RICHARD COTTON
Richard Cotton was appointed President and Managing Director, CNBC Europe, in November 2000. Broadcast from London, CNBC Europe currently reaches some 70 million households across the continent. Cotton is responsible for all aspects of the channel’s operations and for carrying out the network’s strategic initiatives, which include increasing its distribution, expanding locally produced European programming, extending live coverage from the leading European financial centers, and developing additional local-language affiliates to add to its Italian and Turkish CNBC services.

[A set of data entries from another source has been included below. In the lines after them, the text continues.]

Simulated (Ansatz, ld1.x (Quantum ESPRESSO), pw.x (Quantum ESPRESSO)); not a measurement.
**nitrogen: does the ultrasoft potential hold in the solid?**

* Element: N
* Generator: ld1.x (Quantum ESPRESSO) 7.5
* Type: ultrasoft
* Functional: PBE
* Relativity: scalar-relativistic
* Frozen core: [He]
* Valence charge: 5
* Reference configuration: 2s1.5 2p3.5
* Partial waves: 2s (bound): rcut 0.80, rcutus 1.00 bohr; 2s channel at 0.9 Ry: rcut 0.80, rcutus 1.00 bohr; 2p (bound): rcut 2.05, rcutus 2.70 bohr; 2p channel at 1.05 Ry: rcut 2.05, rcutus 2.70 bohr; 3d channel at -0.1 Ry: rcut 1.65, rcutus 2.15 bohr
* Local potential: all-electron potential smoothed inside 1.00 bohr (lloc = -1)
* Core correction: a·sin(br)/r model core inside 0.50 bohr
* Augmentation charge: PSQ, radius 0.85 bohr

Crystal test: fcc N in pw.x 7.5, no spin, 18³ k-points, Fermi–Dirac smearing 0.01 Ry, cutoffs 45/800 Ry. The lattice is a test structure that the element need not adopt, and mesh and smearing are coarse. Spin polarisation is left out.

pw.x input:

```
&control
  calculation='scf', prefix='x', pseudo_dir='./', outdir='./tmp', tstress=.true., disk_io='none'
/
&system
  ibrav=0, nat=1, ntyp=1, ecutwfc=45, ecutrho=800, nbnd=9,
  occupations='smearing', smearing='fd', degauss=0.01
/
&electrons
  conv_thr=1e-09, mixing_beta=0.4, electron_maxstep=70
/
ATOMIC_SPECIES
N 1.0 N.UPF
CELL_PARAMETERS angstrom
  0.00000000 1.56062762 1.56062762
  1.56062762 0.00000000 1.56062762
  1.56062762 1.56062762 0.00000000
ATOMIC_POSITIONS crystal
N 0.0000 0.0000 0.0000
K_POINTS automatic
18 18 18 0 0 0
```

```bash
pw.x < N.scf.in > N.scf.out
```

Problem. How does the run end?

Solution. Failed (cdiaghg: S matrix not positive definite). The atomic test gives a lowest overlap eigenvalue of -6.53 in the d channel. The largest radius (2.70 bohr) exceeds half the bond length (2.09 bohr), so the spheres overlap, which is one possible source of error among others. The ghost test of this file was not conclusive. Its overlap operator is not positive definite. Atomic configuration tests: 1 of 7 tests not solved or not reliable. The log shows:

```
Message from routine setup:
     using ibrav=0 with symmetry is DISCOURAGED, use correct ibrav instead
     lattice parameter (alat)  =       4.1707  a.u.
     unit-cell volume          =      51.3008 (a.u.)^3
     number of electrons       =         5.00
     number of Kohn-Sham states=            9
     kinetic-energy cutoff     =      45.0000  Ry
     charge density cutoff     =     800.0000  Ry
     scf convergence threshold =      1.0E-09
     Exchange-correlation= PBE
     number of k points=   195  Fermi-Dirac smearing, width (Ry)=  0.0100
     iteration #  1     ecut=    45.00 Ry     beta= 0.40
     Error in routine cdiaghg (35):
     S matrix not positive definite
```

Prior to this appointment, Cotton served as executive vice president and general counsel of NBC, a position he held for eleven years. He supervised NBC’s Law Department, which provides legal advice to all NBC business units, and the network’s Washington office, which is responsible for NBC’s regulatory and legislative agenda at the FCC and in Congress.
As NBC’s general counsel, Cotton led the company’s successful efforts in urging the repeal of the financial-interest and syndication rules and the primetime access rule. He supervised NBC’s participation in the debates leading to the 1996 rewriting of telecommunications laws and in the FCC’s reviews of various broadcast regulations during the 1990s.
From 1987 to 1989, Cotton was the president and chief executive officer of Washington-based management company HCX Inc. From 1980 to 1986, he was in private practice, specializing in health and environmental regulation, First Amendment and libel issues, and litigation in federal and state courts at the trial and appellate levels.
He was appointed the deputy executive secretary of the U.S. Department of Health, Education and Welfare under Secretary Joseph A. Califano in 1977 and was named the executive secretary in 1978. In 1980, he became the special counsel to Deputy Secretary John Sawhill of the U.S. Department of Energy.
Cotton served as law clerk to Judge J. Skelly Wright of the U.S. Court of Appeals for the District of Columbia Circuit from 1969 to 1970 and to Justice William J. Brennan Jr. of the Supreme Court of the United States from 1970 to 1971.
After completing his undergraduate degree in 1965 at Harvard, Cotton joined Newsweek magazine as a correspondent in the Chicago bureau. In 1969, he graduated cum laude from the Yale Law School, where he was the executive editor of the Yale Law Journal. His career includes assignments as special counsel and managing attorney for the Concord office of New Hampshire’s Legal Assistance unit, where he pursued law-reform litigation; and as a staff attorney for the Natural Resources Defense Council in Palo Alto, California. He also taught law at the University of California at Berkeley.
Cotton is married to Jamie Fellner, an associate counsel of Human Rights Watch. They have two children.